Pope Leo XIV received a host of Hollywood celebrities on Saturday, underscoring the role of cinema for marginalised communities and voices.

“It comforts me to think that cinema is not just ‘moving pictures’; it is putting hope in motion,” Leo said.

“One of the most precious contributions of the cinema is precisely that of helping the spectator to return to himself, to look with new eyes at the complexity of his own experience, to see the world again as if for the first time, and to rediscover, in this exercise, a portion of that hope without which our existence is not full,” the Pontiff stressed.

Describing film as “a popular art in the noblest sense, intended for and accessible to all,” Leo urged the celebrities and filmmakers assembled in a frescoed Vatican audience hall to utilise their medium to include marginal voices.
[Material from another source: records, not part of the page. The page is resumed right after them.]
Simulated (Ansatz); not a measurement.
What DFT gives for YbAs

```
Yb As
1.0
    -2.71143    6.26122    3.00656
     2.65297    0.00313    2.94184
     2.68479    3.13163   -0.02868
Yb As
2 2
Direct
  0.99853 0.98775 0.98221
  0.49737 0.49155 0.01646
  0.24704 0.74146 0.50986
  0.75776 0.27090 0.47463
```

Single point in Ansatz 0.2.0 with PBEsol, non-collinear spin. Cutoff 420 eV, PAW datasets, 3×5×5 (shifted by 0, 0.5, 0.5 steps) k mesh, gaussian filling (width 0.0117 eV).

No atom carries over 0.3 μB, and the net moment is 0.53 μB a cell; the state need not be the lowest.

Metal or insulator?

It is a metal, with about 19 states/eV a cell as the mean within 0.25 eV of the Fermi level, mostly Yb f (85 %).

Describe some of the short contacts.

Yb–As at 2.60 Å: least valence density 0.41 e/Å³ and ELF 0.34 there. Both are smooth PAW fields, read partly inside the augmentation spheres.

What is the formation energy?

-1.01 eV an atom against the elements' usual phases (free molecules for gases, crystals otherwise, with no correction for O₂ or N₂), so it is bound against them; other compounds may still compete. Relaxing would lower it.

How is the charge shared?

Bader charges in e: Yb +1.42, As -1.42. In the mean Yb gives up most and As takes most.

According to a Vatican statement, “The Pontiff expressed his desire to deepen dialogue with the world of cinema and in particular with actors and directors, exploring the possibilities that artistic creativity offers to the mission of the Church and the promotion of human values.”

Leo, 70, the first American pope, was presented with an NBA Knicks team jersey with the words ‘Pope Leo’ and the number 14 by Hollywood director Spike Lee, while Cate Blanchett gifted the Pontiff a bracelet.

Ahead of Saturday’s visit, the Pope had shared some four of his favourite films: “It’s a Wonderful Life,” “The Sound of Music,” “Ordinary People,” and “Life Is Beautiful.”.

The visiting film stars included Spike Lee, Cate Blanchett, Monica Bellucci, Marco Bellocchio, Stefania Sandrelli, and Greta Gerwig.

Pope: ‘Cinemas and theatres are beating hearts

According to the Pope, cinema must not be afraid of confronting the wounds of the world. “Violence, poverty, exile, loneliness, addictions, and forgotten wars are wounds that ask to be seen and told,” he told those present in the Clementine Hall.

“Great cinema does not exploit pain: it accompanies it, investigates it. This is what all great directors have done.

Giving voice to the complex, contradictory, sometimes obscure feelings that dwell in the heart of the human being is an act of love,” Prevost went on to emphasise, recalling that “the cinema, without being didactic, has within itself, in its authentically artistic forms, the possibility of educating the gaze.”

The Pope then thanked all the figures of the cinema, not only actors and directors, but also cameramen, assistants, sound engineers, make-up artists, costume designers, trying to mention them all and apologising for those not remembered.

“May your cinema always remain a meeting place, a home for those seeking meaning, and a language of peace. May it never lose the capacity to amaze, continuing to show us even a single fragment of the mystery of God,” the Pope said.

He then warned them against what he called “the logic of the algorithm, which tends to repeat what ‘works,’ but art opens to what is possible.”

“Not everything has to be immediate or predictable: defend slowness when it serves, silence when it speaks, and difference when it provokes. Beauty is not only evasion but, above all, invocation,’ he added.

The Pope: ‘We need witnesses of hope.’

In a sign of how seemingly star-struck he was, the Chicago-born Leo spent nearly an hour after the audience greeting chatting amiably with each of the participants, something he rarely does for large audiences.

Drawing applause from the celebrities, Leo acknowledged that the film industry and cinemas around the world were experiencing a decline, with theatres that had once been important social and cultural meeting points disappearing from neighbourhoods.

“I urge institutions not to give up, but to cooperate in affirming the social and cultural value” of movie theatres, he said.

Many celebrities said they found Leo’s words inspiring and expressed awe as they walked through the halls of the Vatican Apostolic Palace, where a luncheon reception awaited them after the audience.

The encounter, organised by the Vatican’s culture ministry, follows on from similar audiences Pope Francis had in recent years with artists and comedians and forms part of the Vatican’s efforts to reach out beyond the Catholic Church to engage with the secular world.